Not content with shutting down ABS-CBN’s free radio and TV operations, the National Telecommunications Commission (NTC) on Tuesday ordered the company’s subsidiary Sky Cable Corp. to close channels that air on its digital TVPlus service and to stop its direct-to-home satellite transmission.
In doing so, the NTC said when ABS-CBN’s legislative franchise expired on May 4, so did Sky Cable’s subsisting congressional franchise to install, operate or maintain a direct broadcast satellite service.
The NTC’s new cease-and-desist order does not affect the company’s cable TV service—at least not yet.
Still, the new move is significant, as it turns the screws on a company with which President Rodrigo Duterte has been at odds since it failed to air some of his paid political advertisements during the 2016 elections.
In a statement, Sky Cable said some 1.5 million subscribers nationwide, including those in remote areas that do not receive television signals, will be deprived of access to the channels they carry that bring them news, information, education and entertainment. More than 4 million people subscribe to TVPlus.
The NTC order also directs Sky Cable to refund the subscribers to its direct-to-home satellite service.
The industry regulator also ordered ABS-CBN to cease and desist from operating digital television transmission through their TVPlus via Channel 43 in Metro Manila.
The significance of the NTC’s actions has not been lost on free press advocates.
The National Union of Journalists of the Philippines said Tuesday’s order deprived millions more Filipinos of their right to choose how they receive news and entertainment.
“It is clear that the end goal of this administration is not only to shut down ABS-CBN, but to send a message throughout the media industry that other news organizations may face the same fate unless they surrender their watchdog role… [that is] the critical and independent reportage that is an essential part of the media’s mission,” it said in a statement.

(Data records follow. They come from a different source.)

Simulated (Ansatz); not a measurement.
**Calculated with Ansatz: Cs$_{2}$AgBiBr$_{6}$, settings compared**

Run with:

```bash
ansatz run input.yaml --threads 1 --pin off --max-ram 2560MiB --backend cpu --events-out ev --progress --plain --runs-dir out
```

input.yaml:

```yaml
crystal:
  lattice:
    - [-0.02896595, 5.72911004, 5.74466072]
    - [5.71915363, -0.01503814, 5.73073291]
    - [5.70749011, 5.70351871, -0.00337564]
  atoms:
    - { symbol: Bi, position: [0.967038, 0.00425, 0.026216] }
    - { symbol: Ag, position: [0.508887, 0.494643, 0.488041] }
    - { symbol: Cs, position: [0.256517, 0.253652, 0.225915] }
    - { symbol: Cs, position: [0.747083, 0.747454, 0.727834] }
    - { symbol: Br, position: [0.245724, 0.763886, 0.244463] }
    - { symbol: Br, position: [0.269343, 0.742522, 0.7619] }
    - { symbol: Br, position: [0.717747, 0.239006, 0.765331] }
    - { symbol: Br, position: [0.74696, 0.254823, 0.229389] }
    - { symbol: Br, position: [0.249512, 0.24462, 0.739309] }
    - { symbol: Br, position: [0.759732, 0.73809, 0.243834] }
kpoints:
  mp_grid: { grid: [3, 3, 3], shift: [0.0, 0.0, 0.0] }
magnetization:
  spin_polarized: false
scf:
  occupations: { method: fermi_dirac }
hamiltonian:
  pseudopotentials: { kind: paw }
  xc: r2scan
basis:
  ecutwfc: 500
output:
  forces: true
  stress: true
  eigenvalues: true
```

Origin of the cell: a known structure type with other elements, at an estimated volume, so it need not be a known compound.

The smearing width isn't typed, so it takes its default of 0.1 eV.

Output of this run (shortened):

“Watch what we do, not what we say,” was the famous advice that US President Richard Nixon’s first attorney general, John Mitchell, gave the press at the onset of the Nixon presidency in 1969.
Mr. Duterte, through his mouthpiece at the Palace, constantly reminds us that he values and respects freedom of speech, but what have his people been doing?
Only recently, a Manila court convicted a journalist who has been critical of the administration’s bloody war on drugs, of cyber libel—even though the offending article had been published before cyber libel was even a crime.
Then Mr. Duterte’s solicitor general filed a petition with the Supreme Court seeking to nullify ABS-CBN’s franchise. The petition was rejected, but only after the NTC shut the network down—accomplishing what the President’s hatchet man, the solicitor-general, hoped to do and silencing yet another independent voice in an increasingly bleak media landscape.